Photo by Claudio Schwarz on Unsplash
Sarah and I had been best friends since third grade. We'd survived middle school awkwardness together, cried through high school breakups in her basement, and made elaborate plans about how we'd be roommates in the city after college. We had a language only we understood—inside jokes that stretched back two decades, pet names, a whole mythology built from our shared history.
Then something happened that no one warns you about: we both got exactly what we wanted, and it turned out we wanted completely different things.
The Slow Fade That Feels Like Betrayal
After college, Sarah landed her dream job at a nonprofit focused on environmental policy. She moved to Portland, began dating someone seriously, and threw herself into work that genuinely mattered to her. Meanwhile, I took a marketing role at a tech company, stayed in our hometown, and spent my spare time building a small side business.

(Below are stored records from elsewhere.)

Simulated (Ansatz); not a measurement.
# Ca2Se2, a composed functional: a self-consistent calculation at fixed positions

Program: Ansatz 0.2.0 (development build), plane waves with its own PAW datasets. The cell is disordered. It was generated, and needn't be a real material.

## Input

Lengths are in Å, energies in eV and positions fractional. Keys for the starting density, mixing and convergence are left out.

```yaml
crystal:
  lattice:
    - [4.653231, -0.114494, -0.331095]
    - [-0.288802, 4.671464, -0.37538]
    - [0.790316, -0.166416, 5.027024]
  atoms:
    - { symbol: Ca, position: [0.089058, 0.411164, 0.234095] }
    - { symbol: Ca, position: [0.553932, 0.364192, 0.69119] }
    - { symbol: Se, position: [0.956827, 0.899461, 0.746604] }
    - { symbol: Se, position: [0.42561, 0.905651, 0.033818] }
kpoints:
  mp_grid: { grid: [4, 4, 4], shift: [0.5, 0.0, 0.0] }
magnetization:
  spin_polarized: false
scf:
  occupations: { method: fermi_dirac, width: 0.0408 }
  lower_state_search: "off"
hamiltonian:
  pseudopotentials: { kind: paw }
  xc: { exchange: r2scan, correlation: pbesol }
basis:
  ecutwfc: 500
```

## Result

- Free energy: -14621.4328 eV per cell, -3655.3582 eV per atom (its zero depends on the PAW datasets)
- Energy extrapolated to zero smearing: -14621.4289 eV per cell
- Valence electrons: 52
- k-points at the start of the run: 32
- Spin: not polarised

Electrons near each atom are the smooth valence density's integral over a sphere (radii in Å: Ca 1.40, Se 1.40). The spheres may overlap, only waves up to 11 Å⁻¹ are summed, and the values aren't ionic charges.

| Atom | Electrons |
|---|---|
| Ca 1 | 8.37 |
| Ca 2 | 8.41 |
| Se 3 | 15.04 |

The first year apart wasn't so bad. We did the long-distance friendship thing—FaceTimes every couple weeks, annual visits, the usual promises that distance wouldn't change us. But by year two, something had shifted. When we talked, the silences felt longer. We'd have nothing to report about the other's daily life because the texture of our days had become completely foreign to each other.
I'd call her excited about a client win, and she'd offer congratulations that felt practiced. She'd tell me about an environmental justice project she was leading, and I'd realize halfway through that I was nodding along without actually understanding why it mattered so much to her. We were performing friendship rather than living it.
The worst part? Neither of us did anything wrong. There was no fight, no betrayal, no dramatic falling out. We just became people who didn't fit in each other's lives anymore. It felt like the cruelest kind of ending because I couldn't even be angry about it.
When Growth Looks Like Loss
What nobody tells you about becoming an adult is that personal growth is inherently lonely sometimes. As you change—your values shift, your priorities reshape, your vision for your future crystallizes—you inevitably grow away from people who were walking the same path as you.
I spent months wondering if I'd done something wrong. Did I not make enough effort? Should I have moved to Portland too? Should I have pursued something more meaningful than marketing? The guilt was suffocating. Our friendship had been one of the constants of my life, and I felt like I'd failed to maintain it.
Here's what I eventually realized: I wasn't grieving a breakup. I was grieving the versions of ourselves that had needed each other so desperately. The Sarah who needed someone to help her survive high school doesn't exist anymore. The me who needed a partner-in-crime for weekend adventures has transformed into someone who's satisfied with solo projects and a quieter life.
This kind of loss is unique because you can't point to a specific moment when it happened. It's not like having a clear breaking point where you establish new boundaries. Instead, it's a gradual fading where you realize one day that the person you've known forever feels like someone you're being polite to.
The Guilt That Comes With Relief
Here's the part that made me feel like a terrible person: once I stopped trying so hard, I felt relieved.
There was no more pressure to force conversations. No more anxiety before our scheduled calls because we hadn't much to say. No more guilt about not visiting often enough or not remembering the specific details of her work projects. The friendship had been turning into an obligation, and when I finally released it, I felt lighter.
That relief made me feel like a monster. Shouldn't I be devastated? Shouldn't I be fighting harder to save a 25-year friendship? Instead, I felt oddly peaceful about the distance. And that peace terrified me.
But I've come to understand that it's okay. The friendship served its purpose beautifully. It shaped who I became. Every inside joke was real, every tear we cried for each other was genuine, every moment of that history is still mine. It doesn't become less valuable just because we're not actively living it together anymore.
Honoring What Was While Accepting What Is
These days, Sarah and I text maybe once every few months. It's usually something surface-level—she'll send me a meme she knows I'll appreciate, I'll share a news article about her nonprofit's recent victories. We're friendly. We're just not friends anymore.
That sounds sad when I write it out, but it's not. It's honest. And honestly, that's more respectful to both of us than continuing to pretend we're the people we used to be.
I've learned that growing apart from someone you love isn't a failure. It's sometimes exactly what's supposed to happen. The person you needed to become required moving in a direction your best friend wasn't walking. That's not a tragedy. That's just life.
Now, when I feel that twinge of sadness about Sarah, I do something that actually honors our friendship: I sit with the memory of who we were, grateful for it, without trying to resurrect it. I let myself feel the loss without shame. And I understand that some of the most important people in our lives are meant to be chapters in our story, not the entire narrative.

Comments (0)
No comments yet. Be the first to share your thoughts!
Sign in to join the conversation.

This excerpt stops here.